Album Reviews

Lowell Levinger

Get Together - Banana Recalls Youngbloods Classics

Artist:     Lowell Levinger

Album:     Get Together - Banana Recalls Youngbloods Classics

Label:     Grandpa Raccoon Records

Release Date:     09/11/2015


It seems that 2015 is the year to mark major milestones, especially when it comes to the various 50 year anniversary celebrations. Let’s see — there’s the Grateful Dead, the Jefferson Airplane, “Satisfaction,” “Help”… the list goes on and on. But for those that weren’t members of the A team, the occasion might sadly go unnoticed.

So leave it to Lowell Levinger — who once went under the rather odd nickname “Banana” — to mark the anniversary of the band to which he belonged, the group that was known as the Youngbloods. True, they may not have made quite the same impression that their contemporaries did at the time, but with at least a couple of significant songs that generated permanent placement on oldies radio — those being “Get Together” and “Darkness Darkness” — it’s appropriate that some remembrance is shared, even if it comes from a member of the original ensemble. Thus, Get Together — Banana Recalls Youngbloods Classics offers due homage to a band whose unassuming demeanor made them as much a forewarner of essential Americana as the Byrds, Buffalo Springfield or any California contemporary.

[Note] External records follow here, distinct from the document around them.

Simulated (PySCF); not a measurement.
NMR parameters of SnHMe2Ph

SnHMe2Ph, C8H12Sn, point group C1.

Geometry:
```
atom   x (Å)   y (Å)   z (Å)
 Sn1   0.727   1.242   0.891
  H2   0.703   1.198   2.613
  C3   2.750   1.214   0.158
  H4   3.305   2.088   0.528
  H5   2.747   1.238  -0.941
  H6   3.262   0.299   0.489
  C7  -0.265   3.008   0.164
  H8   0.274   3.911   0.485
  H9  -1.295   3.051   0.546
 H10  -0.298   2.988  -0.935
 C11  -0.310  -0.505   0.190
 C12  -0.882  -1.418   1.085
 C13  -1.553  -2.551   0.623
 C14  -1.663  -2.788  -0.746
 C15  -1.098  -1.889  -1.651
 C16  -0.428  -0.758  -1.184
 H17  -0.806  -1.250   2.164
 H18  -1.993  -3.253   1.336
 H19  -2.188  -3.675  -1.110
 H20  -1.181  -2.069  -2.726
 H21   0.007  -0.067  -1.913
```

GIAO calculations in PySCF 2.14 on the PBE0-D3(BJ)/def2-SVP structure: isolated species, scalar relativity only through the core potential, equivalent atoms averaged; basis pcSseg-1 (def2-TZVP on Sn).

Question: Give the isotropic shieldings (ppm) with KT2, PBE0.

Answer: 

It’s apt then that in looking back, Levinger reshuffles these songs with a series of homespun arrangements, bringing in special guests like former bandmate Jesse Colin Young, Ry Cooder, David Grisman, Nina Gerber, Dan Hicks and Peter Rowan to give the recordings an authentic folk-like flair. Accordingly, “Stagger Lee,” “Sugar Babe,” “Euphoria” and, natch, the aforementioned signature songs sound appropriately vintage without distancing them from the originals. “Hippie From Olema,” a dated parody of “Okie from Muskogee,” and the elegiac “On Sir Francis Drake” offer a similar appeal, but it’s the communal spirit that serves the songs best. Consequently, credit Banana for taking an approach that remains as ripe as ever.